You would think computers would be super smart — and infinitely better than humans — at figuring out how to get from Point A to Point B. Isn’t that why we use Google Maps and the like as navigational aids?
But it turns out that computers are not great at getting animated characters from one point to another. For long, this has posed a sticky problem for scientists and game developers. Consequently, on-screen personas are jumpy, awkward and plain inefficient — though these probably add a comic element to animated shows, in games the lapse can be critical to users, and certainly strain the resources of a computer.
Nevertheless, this is a serious problem that gripped software developers. The good news is: a breakthrough has been cited at NICTA.
Daniel Harabor, a PhD student with a fascination for artificial intelligence environment in video games, promises a future where animated characters in computer games move more efficiently, naturally and intelligently.
“In video games, characters don’t move around in an intelligent way – they take dead end routes, bump into things – and I was curious about how this could be addressed,” he says. “Once I started looking into it, it turned out that finding the shortest path between two points is a really difficult problem for scientists and games developers.”
Thus far, developers have addressed this problem by making “approximate paths” for their characters to take.
The leap forward
“This is a common approach. The character doesn’t find the shortest path, but they find one that is pretty good,” Harabor explained. However, “this can be costly in terms of memory and CPU, which is important because the bulk of available CPU and memory in computer games must be given over to rendering the environment to make the game viable. The less memory and CPU required getting your character from A to B, the better.”
Harabor’s “Jump Point Search” tries to efficiently speed up the process of finding the shortest path, by eliminating several less efficient routes. The technology identifies, on the fly, a large number of equivalent solutions but examines only those paths that are “fundamentally different,” eliminating redundant work.
“The algorithm is fast, requires no additional memory, zero pre-processing time, and always returns the shortest path,” says Harabor. “On maps taken from real computer games, the approach is 10-15 times faster, on average, than comparable industry standard techniques.”
“Daniel’s achievement is a tribute to his talent and hard work, and also to the collaborative research environment we foster here at NICTA, where students are supported and guided by some of the most accomplished ICT researchers in the world,” said NICTA CEO Hugh Durrant-Whyte. “He has a very bright future.”

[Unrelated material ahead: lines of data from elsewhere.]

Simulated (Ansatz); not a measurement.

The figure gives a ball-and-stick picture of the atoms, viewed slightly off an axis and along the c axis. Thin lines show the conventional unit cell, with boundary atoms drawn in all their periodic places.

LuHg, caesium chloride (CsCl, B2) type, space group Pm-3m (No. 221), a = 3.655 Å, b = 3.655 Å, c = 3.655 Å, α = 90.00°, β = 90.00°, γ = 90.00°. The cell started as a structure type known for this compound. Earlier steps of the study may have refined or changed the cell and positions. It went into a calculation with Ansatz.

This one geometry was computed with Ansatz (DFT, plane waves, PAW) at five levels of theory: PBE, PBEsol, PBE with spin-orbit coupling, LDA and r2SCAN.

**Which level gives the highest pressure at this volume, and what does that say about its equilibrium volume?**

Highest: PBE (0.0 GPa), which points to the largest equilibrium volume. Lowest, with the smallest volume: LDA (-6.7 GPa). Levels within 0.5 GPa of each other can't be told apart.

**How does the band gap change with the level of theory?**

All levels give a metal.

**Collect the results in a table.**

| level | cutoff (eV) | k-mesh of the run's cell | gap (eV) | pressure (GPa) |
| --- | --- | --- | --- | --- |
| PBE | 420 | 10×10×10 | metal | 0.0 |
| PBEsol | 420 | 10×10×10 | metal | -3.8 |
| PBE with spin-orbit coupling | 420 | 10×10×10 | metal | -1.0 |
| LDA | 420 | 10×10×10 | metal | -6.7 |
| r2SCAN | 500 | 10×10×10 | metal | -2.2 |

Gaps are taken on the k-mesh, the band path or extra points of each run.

Harabor’s Jump Start Search was “highly commended” at the Nasscom Student Innovation Awards presented earlier this month at the CeBIT. Harabor, who is studying for a doctorate in Computer Science at the Australian National University and NICTA, is evaluating if he can use the Jump Point Search algorithm to take a stab at real-world problems such as finding the most efficient route on a road network. He is also working on making the algorithm run even faster.
“We are trying to identify real-world applications that are analogous to the computer games environment.”
Harabor’s supervisors at NICTA are Phil Kilby, a NICTA Principal Researcher and joint winner of the ICT category of The Australian’s Innovation Challenge last year. He was also supervised by former NICTA Senior Researcher Adi Botea and NICTA Researcher Alban Grastien.